Could you check and finish from here?

PS the final result is $I(y)=(-1)^{n+1}\sqrt\pi\, 2^{n-1}(2n-1)!!\,y\,(1-y^2)^{n-1}$

Answer 2

1. This source was used: Functions
2. Evaluate: $$I=\int_{\Bbb R}xe^{-x^2}H_{2n-1}(xy)dx= 2\int_0^∞xe^{-x^2}\biggl((2n-1)!\sum_{k=0}^{\lfloor{n-\frac 12}\rfloor}\frac{(-1)^k(2xy)^{2n-2k-1}}{k!(2n-2k-1)!}\biggr)dx$$
3. $$2\int_0^∞xe^{-x^2}\biggl((2n-1)!\sum_{k=0}^{\lfloor{n-\frac 12}\rfloor}\frac{(-1)^k(2y)^{2n-2k-1}}{k!(2n-2k-1)!}\biggr)dx= 2(2n-1)!\sum_{k=0}^{\lfloor{n-\frac 12}\rfloor}\frac{(-1)^k(2y)^{2n-2k-1}}{k!(2n-2k-1)!} \int_0^∞e^{-x^2}x ^{2n-2k-2}dx$$
4. Logically this integrand looks like the one of the gamma functions. If we expand the $x^{2n-2k-2}$ part, then:
5. $$\int_0^ ∞ e^{-x^2} {(x^2)}^{n-k-\frac 12}x dx=^{u=x^2}\int_0^ ∞ e^{-u} u^{n-k-\frac 12}du=Γ\biggl(n-k+\frac 12 \biggr)$$
6. Therefore our possible final answer is: $$I=2(2n-1)!\sum_{k=0}^{\lfloor{n-\frac 12}\rfloor}\frac{(-1)^k(2y)^{2n-2k-1}}{k!(2n-2k-1)!} Γ\biggl(n-k+\frac 12 \biggr),Re(k-n)<\frac 12 $$
7. Proof of integral:Proof

Much easier integral using same method and substitution of summation bounds:$$\int_0^ ∞ xH_n(x) e^{-x^2} dx=\frac{\sqrt π 2^{n-2}}{Γ\biggl(\frac{3-n}{2}\biggr)}$$

Try it out and you will see it is intriguing.
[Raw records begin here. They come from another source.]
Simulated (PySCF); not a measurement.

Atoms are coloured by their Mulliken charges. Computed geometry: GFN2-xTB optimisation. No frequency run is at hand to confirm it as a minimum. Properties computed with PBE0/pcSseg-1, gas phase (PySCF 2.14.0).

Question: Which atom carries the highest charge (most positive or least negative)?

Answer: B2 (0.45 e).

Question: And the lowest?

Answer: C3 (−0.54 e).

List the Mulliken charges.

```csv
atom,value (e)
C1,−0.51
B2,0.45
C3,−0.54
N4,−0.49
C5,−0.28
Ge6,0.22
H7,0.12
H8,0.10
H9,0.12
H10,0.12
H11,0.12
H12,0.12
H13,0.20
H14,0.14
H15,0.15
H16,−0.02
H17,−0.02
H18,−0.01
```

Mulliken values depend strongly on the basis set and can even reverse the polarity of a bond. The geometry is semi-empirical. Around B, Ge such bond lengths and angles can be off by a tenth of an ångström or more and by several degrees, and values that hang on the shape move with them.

As always this answer may not be correct, so please leave me feedback!I am not sure if the integral can be split apart into 0 to infinity

Or you could always just use the definition of the integral to get a series right away with a limit.

Answer 3

The answer relies on the "Hermite multiplication theorem" (which can be found on the wiki) $$ H_n(xy) = \sum_{m=0}^{\left \lfloor \frac{n}{2} \right \rfloor}y^{n-2m}(y^2-1)^m {n \choose 2m}\frac{(2m)!}{m!}H_{n-2m}(x). $$

I will change your integral a bit $$ I_N = \int_{-\infty}^\infty xH_N(xy)\exp(-x^2)dx. $$ Expanding (using the Hermite multiplication theorem and the fact that $x=\frac{1}{2}H_1(x)$) $$ I_N=\sum_{m=0}^{\left \lfloor \frac{N}{2} \right \rfloor}y^{N-2m}(y^2-1)^m {N \choose 2m}\frac{(2m)!}{m!}\frac{1}{2}\int_{-\infty}^\infty H_1(x)H_{N-2m}(x)\exp(-x^2)dx. $$ Now we can use orthogonality $$ \int_{-\infty}^\infty H_a(x)H_b(x)\exp(-x^2)dx =2^a\sqrt{\pi}a!\delta_{a,b} $$ to enforce $N-2m=1$, or in other words $m=\frac{N-1}{2}$. Since $m$ is an integer, this implies $N$ must be odd (which is enforced by your notation $N=2n-1$). Thus, $$ I_N=\begin{cases} 0 & N \textrm{ even} \\ \sqrt{\pi}\frac{N!}{\left(\frac{N-1}{2}\right)!}y(y^2-1)^{\frac{N-1}{2}} & N \textrm{ odd} \end{cases}. $$ Therefore, your integral is $$ \int_{-\infty}^\infty xH_{2n-1}(xy)\exp(-x^2)dx = \sqrt{\pi}\frac{(2n-1)!}{\left(n-1\right)!}y(y^2-1)^{n-1}. $$ You could expand this with the binomial theorem for a series in $y$ but I think this form is the most elegant.

This agrees with @svyatoslav's answer above. To see this, note $(-1)^{n+1}=(-1)^{n-1}$ and therefore the negative sign can be taken into the $(1-y^2)^{n-1}$ term and for odd numbers, the double factorial is precisely equal to $$ (2n-1)!! = \frac{(2n-1)!}{2^{n-1}(n-1)!} $$ see, for example, the wiki.